FupDuck features puppet magic, grown-up words, childlike sensibilities and thetunes of The White Ghost Shivers
I was decidedly giddy leading up to the opening of Glass Half Full Theatre’s production of Fup Duck, a puppet show for grown-ups (and children who already know the f-word). I'm solidly in the generation that was raised by Jim Henson's army of puppets and, as a teenager, I fell unabashedly in love with films like The Dark Crystal and Labyrinth; thus it was with childlike exuberance that I anticipated this evening of entertainment.
The highest praise I can give the Glass Half Full Theatre’s production of FupDuck is that I was still glowing with joy and wonder long after the show, which isn’t to say there aren’t dozens of things I can praise in this show.
FupDuck, sponsored by the Jim Henson Foundation, is artistic director Caroline Reck’s adaptation of a contemporary fable written by Jim Dodge, which tells the story of Jake, a whiskey-distilling octogenarian who receives custody of his orphaned grandson Tiny.
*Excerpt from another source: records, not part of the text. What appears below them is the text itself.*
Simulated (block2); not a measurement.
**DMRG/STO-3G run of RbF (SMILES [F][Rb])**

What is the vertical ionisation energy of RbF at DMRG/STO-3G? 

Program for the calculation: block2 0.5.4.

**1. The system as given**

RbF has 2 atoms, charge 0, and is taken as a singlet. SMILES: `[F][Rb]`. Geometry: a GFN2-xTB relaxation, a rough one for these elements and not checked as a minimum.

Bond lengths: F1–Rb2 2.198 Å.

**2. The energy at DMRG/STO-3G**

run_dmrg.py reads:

Tiny is as gentle as Jake is cantankerous, but by the time Tiny reaches adulthood, the odd couple has fallen into a comfortable routine. They live a quiet isolated existence until one day Tiny finds a baby duck, and brings it home. Fup, the duck, and her nemesis Lock Jaw, the wild hog who orphaned her, become catalysts for Tiny and Jake’s transcendence.
The production features live music by The White Ghost Shivers. Self-described as "a smorgasbord of Cab Calloway, circus sideshow, KISS, cabaret, Hee Haw and Robert Johnson served up at Andy Kaufman's bat-mitzvah," the band is much more than just accompaniment; the band members become characters in and of themselves.
Perched like so many birds on the roof of Jake’s home, the band creates a brilliant atmosphere for the story, witty commentary on the action and an anchor in time and place.
Chris Gibson narrates the story and performs the voices of all the characters. I know not how to describe the consummate skill of his performance without calling out individual moments of magic. Instead, let me just say that he and each of the characters on that stage have separate, distinct lives, as well as that he tells the story from a grounded centered place full of heart.
Then, of course, there are the puppets themselves. Designed and built by Ms. Reck, the puppets are operated by a team of seven puppeteers. The puppeteers, dressed as depression era rural folk, work as a team to bring the story to life.
Although there were regularly six or seven people on stage with the characters, their energy and their focus fed into the life of the puppets. Each of the main characters required at least three puppeteers to operate, and yet when Jake and Tiny sit and share a game of checkers, it seemed to be just the two of them on stage.
FupDuck was everything I hoped it would be. The adaptation is witty and charming, the production speaks to grown-up sensibilities about life and love, while taping into the innocent wonder and joy of one's childlike self.
See this show and, like the title says, if your kids already know the f-word, you should take them too. Actually, this show would be a mighty fine way for them to learn it.
The show runs Aug. 10 – Aug. 25 at the Salvage Vanguard Theater.